论文部分内容阅读
IF the last words you ever hear in China are gan bei(dry glass) you’ll know you went out in a spirited way. drinking has been intimately intertwined in almost every aspect of local culture since the earliest times and any foreigner who has spent time in China will at some point be invited to a formal banquet and encounter the stamina-sapping bout of alcoholic toasts.
Banquets usually take place in an elegantly prepared restaurant private room, and begin with a round of introductions and much applause.
After the first wave of appetizers has been deposited on the Lazy Susan, the host gesticulates to the waiter to bring the first bottle of baijiu, white spirit made from maize, barley, oak or millet and which is strong enough to strip paint. Shot glasses are filled with the 60 percent-proof colorless liquid and then the games begin! The host will normally make the first toast to whoever is the guest of honor and then the group. Going down in rank the next most senior host makes a toast and so on down the line. With each toast it is important to show your glass is empty and all that remain are the alcoholic fumes curling in the air.
After the opening toast, it’s open season. Confusion reigns, with waitresses bringing plate after plate of every imaginable aromatic dish. Chopsticks flash and gan beis follow one after the other, a staccato of empty glasses banging on the table top.

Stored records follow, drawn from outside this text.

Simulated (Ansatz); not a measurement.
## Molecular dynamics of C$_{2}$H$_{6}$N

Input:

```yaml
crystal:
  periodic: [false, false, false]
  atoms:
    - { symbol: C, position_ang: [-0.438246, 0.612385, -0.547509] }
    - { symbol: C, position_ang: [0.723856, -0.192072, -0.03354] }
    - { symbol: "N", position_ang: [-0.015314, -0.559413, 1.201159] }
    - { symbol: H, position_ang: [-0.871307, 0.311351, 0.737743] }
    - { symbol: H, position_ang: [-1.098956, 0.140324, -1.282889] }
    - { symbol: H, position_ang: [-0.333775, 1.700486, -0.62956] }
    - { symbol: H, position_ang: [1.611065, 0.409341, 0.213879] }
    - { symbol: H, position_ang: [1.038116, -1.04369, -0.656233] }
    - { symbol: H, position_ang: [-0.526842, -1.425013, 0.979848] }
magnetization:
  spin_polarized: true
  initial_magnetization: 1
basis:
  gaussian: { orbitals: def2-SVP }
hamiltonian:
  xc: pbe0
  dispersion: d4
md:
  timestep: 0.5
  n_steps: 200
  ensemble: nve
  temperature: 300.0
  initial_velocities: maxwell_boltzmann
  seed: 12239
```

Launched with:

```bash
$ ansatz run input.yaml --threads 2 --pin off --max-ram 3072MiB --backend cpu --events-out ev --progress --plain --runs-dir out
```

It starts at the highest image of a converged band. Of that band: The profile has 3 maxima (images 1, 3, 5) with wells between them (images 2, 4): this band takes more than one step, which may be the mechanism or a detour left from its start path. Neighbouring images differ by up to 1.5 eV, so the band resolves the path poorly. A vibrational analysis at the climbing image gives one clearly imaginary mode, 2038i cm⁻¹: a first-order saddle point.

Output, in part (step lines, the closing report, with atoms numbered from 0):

As a banquet can include anything up to a dozen courses, and each course is interrupted by a toast, prepare for a lot of standing up and sitting down. Just when you start getting comfortable, up you get. Cigarettes are offered between courses and the room takes on a convivial haze.
Refusing to drink means your host loses face big time, so, teetotalers here’s a tip. Ask someone before the banquet to be your designated drinker. It will save you a lot of arguments and dodgy looks from your host. But the poor fellow will have to consume double the amount of alcohol, all in the name of protocol. As a non-drinker you will however be the subject of much jovial teasing as you wet your whistle with water or a soft drink.
Women generally will be required to drink along with their male colleagues, usually wine or beer, and where some hosts may be more lenient on the fairer sex, others will cajole the ladies into emptying their glasses at regular intervals. expect sweaty brows and flushed cheeks.
But drinker or not you will need to make a toast at some point. drinking to friendship is a good idea. Remember Chinese say, “If we are good friends, then bottoms up; if not, then just take a sip.” So whatever you’re drinking, throw it down your throat and show your empty glass to the people around you. This is not the time to sip.
Volumes of conversation rise in proportion to the alcohol intake and in less time than it takes to open a new bottle things can get very loud. Baijiu bottles empty effortlessly, along with red wine –often in larger glasses filled to the brim. As people continue to pour drinks down the hatch, coordination falters and with empty glasses come glassy eyes. The host berates anyone seeming to slacken off on the gan beis and the more boisterous the guests become, the more pleased the host appears.
What seems like an eternity has in fact lasted only two hours. The festivities are over suddenly and without warning. The host rises shakily to his feet, bids farewell and promptly marches out with his entourage in tow, all seemingly red faced and the worse for wear. It’s not so much a drinking marathon but much more like a sprint. It may be so much easier to just stick a hosepipe down each guest’s throat and pump them full of alcohol. But then you couldn’t show your glass was empty. Raising a glass to other cultures always holds an element of unpredictability that is simultaneously eye-opening and informative. We live and learn –and you have to drink to that! Gan bei!